NHB saw Lee Suet Fern as ‘intermediary’ to reach outcome on deed of gift: Lawrence Wong

NHB saw Lee Suet Fern as ‘intermediary’ to reach outcome on deed of gift: Lawrence Wong

Lawrence Wong file
National Development Minister Lawrence Wong. (File photo: TODAY)

SINGAPORE: Minister for National Development Lawrence Wong said on Tuesday (Jul 4) that the National Heritage Board (NHB) viewed Mrs Lee Suet Fern, wife of Mr Lee Hsien Yang and a director on NHB's board in 2015, as “an intermediary to reach a satisfactory outcome with the executors” during the discussions on the Deed of Gift involving artefacts from 38 Oxley Road.

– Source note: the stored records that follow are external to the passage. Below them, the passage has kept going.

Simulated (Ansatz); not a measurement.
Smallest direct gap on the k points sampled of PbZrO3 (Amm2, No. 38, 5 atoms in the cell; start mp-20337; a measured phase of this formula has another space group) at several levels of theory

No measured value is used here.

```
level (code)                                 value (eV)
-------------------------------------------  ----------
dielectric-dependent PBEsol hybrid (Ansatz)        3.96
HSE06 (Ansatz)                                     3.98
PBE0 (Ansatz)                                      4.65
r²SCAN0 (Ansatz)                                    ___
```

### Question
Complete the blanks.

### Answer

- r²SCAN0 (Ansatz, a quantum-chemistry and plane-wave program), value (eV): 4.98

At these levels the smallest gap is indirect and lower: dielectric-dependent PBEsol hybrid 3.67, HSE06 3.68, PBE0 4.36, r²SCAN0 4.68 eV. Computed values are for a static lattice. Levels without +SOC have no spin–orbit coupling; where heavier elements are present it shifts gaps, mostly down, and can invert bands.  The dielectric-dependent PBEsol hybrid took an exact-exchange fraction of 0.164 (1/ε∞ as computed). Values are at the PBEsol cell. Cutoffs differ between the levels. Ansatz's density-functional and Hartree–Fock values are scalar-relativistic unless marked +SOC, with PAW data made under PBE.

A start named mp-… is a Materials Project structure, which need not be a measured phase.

He was responding to questions raised on Monday by several MPs in Parliament over the involvement of Mrs Lee during the discussion between NHB and the executors. Many MPs, including Chua Chu Kang GRC MP Zaqy Mohamad, Nee Soon GRC Lee Bee Wah and Jurong GRC MP Rahayu Mahzam, questioned the “potential conflict of interest” in the involvement of Mrs Lee.

Mr Wong was the Minister for Culture, Community and Youth when the Deed of Gift was issued in 2015 between executors of the estate of the late Mr Lee Kuan Yew and NHB. The deed involved a donation of 38 Oxley Road artefacts to an SG50 exhibition about Singapore’s founding leaders.

According to Mr Wong, the NHB did not approach Mrs Lee. It was Mrs Lee who had reached out to NHB “to assist in the negotiations”.

“NHB thought that at that time as a board member, she could be useful as an intermediary to reach a satisfactory outcome with the executors,” he said. "And indeed, she helped to raise some of NHB’s concerns with them."

However, after “more extensive discussions with the executors to resolve the legal issues”, NHB’s chairman approached Mrs Lee on Jun 12 to request for her to “recuse herself on matters concerning the deed, which she did”.

Mr Wong also clarified the conditions in the deed, which some MPs have described as “strange".

One of these was the requirement for NHB to display only the first part of the demolition clause in Mr Lee Kuan Yew’s will, which sets out his wish to demolish the house, but not the second - which sets out his wishes if the house could not be demolished due to any changes in the law, rules or regulations. The other was the right to buy back the donated items at S$1 as long as the house was not demolished.

Mr Wong noted that throughout the process of negotiations, the executors stood firm on these clauses, with the S$1 buyback provision being “non-negotiable”. Given the executors’ position, NHB was left with two choices which was to “sign the deed on the stipulated terms or do without the artefacts completely”, said Mr Wong.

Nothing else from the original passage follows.